Oregon eyes $1.2 billion for transportation thanks to Biden infrastructure plan

Left: Sustainable. Right: Unsustainable.
(Photo: Jonathan Maus/BikePortland)

A new infrastructure bill from the White House with a significant amount of new infrastructure funding finally passed on Friday afternoon. Of the $1.2 trillion (with a “t”) in Biden’s bill, about one-quarter of it, or $284 billion will go toward new transportation programs and projects. While elected officials are celebrating, national transportation advocacy nonprofit Transportation 4 America is “far more circumspect”.

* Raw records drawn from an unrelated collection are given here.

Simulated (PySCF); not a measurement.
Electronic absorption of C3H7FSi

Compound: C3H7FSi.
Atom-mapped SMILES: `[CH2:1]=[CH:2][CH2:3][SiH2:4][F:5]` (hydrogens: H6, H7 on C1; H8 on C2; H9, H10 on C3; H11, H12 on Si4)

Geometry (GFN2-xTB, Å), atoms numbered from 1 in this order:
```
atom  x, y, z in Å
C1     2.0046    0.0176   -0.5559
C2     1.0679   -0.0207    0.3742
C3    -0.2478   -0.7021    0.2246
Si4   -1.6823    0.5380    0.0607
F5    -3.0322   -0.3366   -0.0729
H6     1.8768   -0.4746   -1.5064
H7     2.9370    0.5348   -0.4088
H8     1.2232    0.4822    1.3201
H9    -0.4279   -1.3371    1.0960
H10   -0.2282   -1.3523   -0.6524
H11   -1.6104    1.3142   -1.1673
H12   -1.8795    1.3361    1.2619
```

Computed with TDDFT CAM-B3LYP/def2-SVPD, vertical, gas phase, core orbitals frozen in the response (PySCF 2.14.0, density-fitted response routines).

The State of Oregon says our share of the federal funds will be about $1.2 billion over the next five years. According to the Oregon Department of Transportation (ODOT), the share of those funds that will go toward “highways” (a broad category of spending that includes most new driving capacity and maintenance on freeways and major highways) is $1 billion and there will be $200 million for “public transportation” (which includes transit, bicycling, walking, and everything not related to increased automobile capacity). Those new funds represent a 38% and 35% funding increase for those two categories.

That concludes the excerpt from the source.